Richard “Chad” Delos Reyes has devoted most of his youthful years pursuing leadership, community service, and political endeavours to help in nation-building and promote love of country among the Filipino youth.  His passion to train the youth has led him to Play for Peace, where he has been equipped to harness his skills and develop his talents to be a powerful influence to young people. The Philippines, a developing country in Asia, faces one of most challenging societal issues – the drug menace – that continues to plague hundreds of Filipino families.  The newly-elected national leaders enjoin the youth to take an active part and represent their sector in the government.  To hear their collective voice, local youth leaders must be elected and youth councils must be organized at the local levels.  What used to be known as “SK” (Sangguniang Kabataan), a youth council in each “barangay” (village), has now been reformed to support youth-related programs, projects, and activities and empower the youth sector.

On July 3, 2016, the Langtad Youth Development Council was formed in response to the government’s directive to reach out to all the youth in each barangay.  Chad, being a former President of the SK Federation of Argao, led the new officers and program heads during their meeting.  Using a Play for Peace session, the new council was able to identify the top three challenges that confront the youth of Langtad: (1) addiction to computer and drugs, (2) lack of education, and (3) low self-esteem.  Play for Peace trainer Chad and Langtad leaders namely Vincent Puerto, Jejo Andrew Puerto, Jason Manayan, Khess Clark Sereno, Kent Gella, Mary Jane Revillas, Leomar Genabe Jr., and Clarence Esca, used collaborative games during the Play for Peace sessions or workshops.  According to Chad, one of the interesting activities was the “Empathy Map,” which they used to better understand each challenge by personifying or role-playing each identified problem or concern.  They were able to come up with a solution using Play for Peace-inspired games and activities.

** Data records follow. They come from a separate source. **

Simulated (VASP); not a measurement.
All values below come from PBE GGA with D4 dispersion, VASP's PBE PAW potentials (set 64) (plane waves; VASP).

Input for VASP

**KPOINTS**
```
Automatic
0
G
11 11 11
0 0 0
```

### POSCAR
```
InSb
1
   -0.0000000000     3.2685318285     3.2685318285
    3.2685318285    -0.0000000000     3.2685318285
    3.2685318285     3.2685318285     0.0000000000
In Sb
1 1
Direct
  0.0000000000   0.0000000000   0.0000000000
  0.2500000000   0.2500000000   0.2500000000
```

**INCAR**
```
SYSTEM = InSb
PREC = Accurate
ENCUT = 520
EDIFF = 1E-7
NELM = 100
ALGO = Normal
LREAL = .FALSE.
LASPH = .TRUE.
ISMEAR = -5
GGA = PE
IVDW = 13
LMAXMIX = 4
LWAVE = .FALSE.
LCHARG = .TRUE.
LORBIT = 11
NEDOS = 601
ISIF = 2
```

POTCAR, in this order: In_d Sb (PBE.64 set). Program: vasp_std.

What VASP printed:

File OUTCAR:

“We will establish the core group of the council members, who are the youth representatives or presidents, with the program heads who will be responsible for the three priorities or challenges,” said Chad. The core group was established, along with its program heads namely Laica Gella, Carlo Manayan, and Jan Tweety Manayan, to spearhead youth projects that will help resolve the top three issues in the village.

Another activity was the creation of a “Full Value Contract,” which symbolized their need to take responsibility for any negative behavior, value themselves yet change for the better, accept their fellow youth in the council, and take interest in the aims of the council. Richard’s perspicuity in sharing his vision for the young ones of Argao reflects his creative display of youth training and empowerment.  His optimism to develop the country’s ideals of patriotism, respect, and academic excellence is seen through his belief in the role of the youth in national development.  Through Play for Peace sessions that he incorporates in his mission for continuous learning, interaction increases and indifference dissipates, behavior improves and motivation rises, and most importantly, support strengthens and safer venues are created for all participants.

“They just don’t attend.  They participate by sharing their ideas,” Chad said. Filipino youth can be trained to fulfill their aspirations for the country. But they must be pursued and their energies channeled deliberately through more meaningful activities like collaborative games and Play for Peace-inspired sessions.